Canadian Collision repair shops and their insurance partners should be investing in training and education to safely repair defective or damaged electrical vehicle (EV) batteries over the next three to five years, attendees heard at Collision Repair magazine’s EV Repair Tour event held in Milton, Ont., Wednesday.
Canada’s federal government wants 100% of new vehicle sales to be zero emissions by 2035, the conference heard. One example showing EV is here to stay is that B.C. now has the second-highest number of EV claims in the world.
And so, collision repair shops and their partner insurers should be educating themselves now about the details of EV repair. To date, the collision repair industry is still in a state of infancy, noted David Giles of the EV Specialists Group.

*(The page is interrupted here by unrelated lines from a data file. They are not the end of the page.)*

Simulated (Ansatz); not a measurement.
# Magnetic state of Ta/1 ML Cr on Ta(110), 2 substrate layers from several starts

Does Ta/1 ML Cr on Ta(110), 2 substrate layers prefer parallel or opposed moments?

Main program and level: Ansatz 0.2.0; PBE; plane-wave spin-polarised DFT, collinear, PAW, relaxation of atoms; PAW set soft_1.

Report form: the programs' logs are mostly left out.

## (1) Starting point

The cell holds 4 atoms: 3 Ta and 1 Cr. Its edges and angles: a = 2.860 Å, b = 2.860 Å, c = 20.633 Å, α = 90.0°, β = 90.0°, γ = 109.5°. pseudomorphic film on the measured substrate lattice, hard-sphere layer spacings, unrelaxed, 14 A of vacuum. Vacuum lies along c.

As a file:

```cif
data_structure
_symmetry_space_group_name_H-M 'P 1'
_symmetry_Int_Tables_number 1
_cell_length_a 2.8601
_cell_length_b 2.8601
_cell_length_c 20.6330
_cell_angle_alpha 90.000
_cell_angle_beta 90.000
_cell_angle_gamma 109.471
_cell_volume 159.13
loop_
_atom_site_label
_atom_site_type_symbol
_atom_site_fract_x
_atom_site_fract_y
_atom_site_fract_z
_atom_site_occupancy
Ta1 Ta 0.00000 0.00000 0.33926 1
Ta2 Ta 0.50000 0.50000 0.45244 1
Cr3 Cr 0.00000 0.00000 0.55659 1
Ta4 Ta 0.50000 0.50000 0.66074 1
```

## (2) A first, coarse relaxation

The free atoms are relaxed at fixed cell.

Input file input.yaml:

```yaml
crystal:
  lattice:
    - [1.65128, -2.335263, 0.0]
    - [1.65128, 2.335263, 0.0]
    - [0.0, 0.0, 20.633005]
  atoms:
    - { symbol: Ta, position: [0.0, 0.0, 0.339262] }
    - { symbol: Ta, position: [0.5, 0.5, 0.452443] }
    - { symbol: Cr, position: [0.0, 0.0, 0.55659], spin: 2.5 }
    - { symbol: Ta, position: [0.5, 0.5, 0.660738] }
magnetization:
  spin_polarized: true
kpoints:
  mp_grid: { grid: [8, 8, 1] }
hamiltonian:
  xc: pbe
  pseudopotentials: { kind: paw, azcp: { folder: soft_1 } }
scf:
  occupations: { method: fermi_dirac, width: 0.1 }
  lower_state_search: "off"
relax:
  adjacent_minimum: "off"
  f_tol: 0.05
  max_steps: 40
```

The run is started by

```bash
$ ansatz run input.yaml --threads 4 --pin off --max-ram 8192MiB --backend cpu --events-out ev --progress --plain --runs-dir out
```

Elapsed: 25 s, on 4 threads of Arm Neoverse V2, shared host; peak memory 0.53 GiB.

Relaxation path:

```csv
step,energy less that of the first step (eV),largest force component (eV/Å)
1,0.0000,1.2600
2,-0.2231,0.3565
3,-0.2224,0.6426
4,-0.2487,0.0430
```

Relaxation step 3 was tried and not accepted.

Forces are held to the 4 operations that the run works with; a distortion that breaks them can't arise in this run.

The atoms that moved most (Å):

But there are significant concerns about safety when repairing EV vehicles with high-voltage batteries and power trains.
“When [an EV vehicle customer] walks into a shop, and the shop [technicians] don’t even know how to turn the vehicle on, they don’t know how to drive it, and they don’t know how to handle the vehicle, that brings in the intimidation factor,” said Giles. “When you look at [EV] training courses, you see guys wearing arc flash protection — they’re wearing the gloves, a smock, boots and pads around the cars.
“And when you ask them, ‘What are you doing?’ They reply: “I’m doing a tire rotation. It’s an electric vehicle, so we have to be safe.”
Training should identify common repair services performed on EV vehicles to help technicians feel more confident about which are dangerous and which are not, Giles recommended.
For example, the use of personal protective equipment (PPE) would be required for doing high-voltage servicing of the battery or AC compressor, but not for basic services like detailing or tire maintenance, which would not require touching any high-voltage car parts.
Related: Why claims frequency is trending for electric vehicles
Still, safety is important when repairing EV batteries, said Joseph Chung of Call 2 Recycle.
“We had the opportunity of spending time with 300 firefighters who were [talking about] how they assess and deal with collisions with damaged EVs on the road,” Chung said. “The interesting thing about EV batteries is that, just by eyeballing it, oftentimes you can’t tell if it’s damaged or defective. And it gets really tricky.
“You have to look at if there’s any gas escaping. Is there a crack or a dent in it? Are there any punctures? Is there any water damage?
“There was a incident, I want to say a month and a half or so ago, down in New Jersey, where one defective battery went unnoticed. There were five different buildings in that area, and they started lighting it up like dominoes. And the entire facility went up in flames. And it’s probably close to a $1-million cost just clearing it out, let alone repairing and rebuilding that facility.”
If shops can’t tell an EV battery is defective or damaged just by looking at it, Chung recommended it would be best to leave that vehicle parked outside the shop, away from other cars or buildings.
Giles said the long life of EV batteries makes it more likely the car owner would prefer to replace a damaged battery with a recycled one in the event of a damage claim.
“The cycle time of the [EV] batteries is incredible — 2,000,” said Giles. “Cycle time means this battery can be fully charged and discharged over 2,000 times if that vehicle gets to a range of 400 kilometers….Even if the car only gets 60% of a usable charge, you’re still over 650,000 kilometers, which means the car is probably going to wear out before the battery….
“The batteries will never wind up in a landfill. They are very recyclable. EV owners would rather have recycled parts put on their vehicle after collision damage than having new parts put on in some cases. That’s the recycling and environmental culture they’re coming from.”
When batteries can’t be fixed, they can be hauled away, but they are treated like hazardous waste, said Chung, whose company hauls away EV batteries as part of its service. Some valuable materials in the battery can be extracted so they can used in the creation of new batteries.
Thus far, regulations around repairing EV batteries safely are in place in B.C., Saskatchewan, Manitoba, Ontario, Quebec and P.E.I, whereas Nova Scotia is tracking to launch their regulations in July 2024. Alberta and New Brunswick will also be coming on board.
The conference heard that all Canadian provinces and territories should have regulations in place by 2026.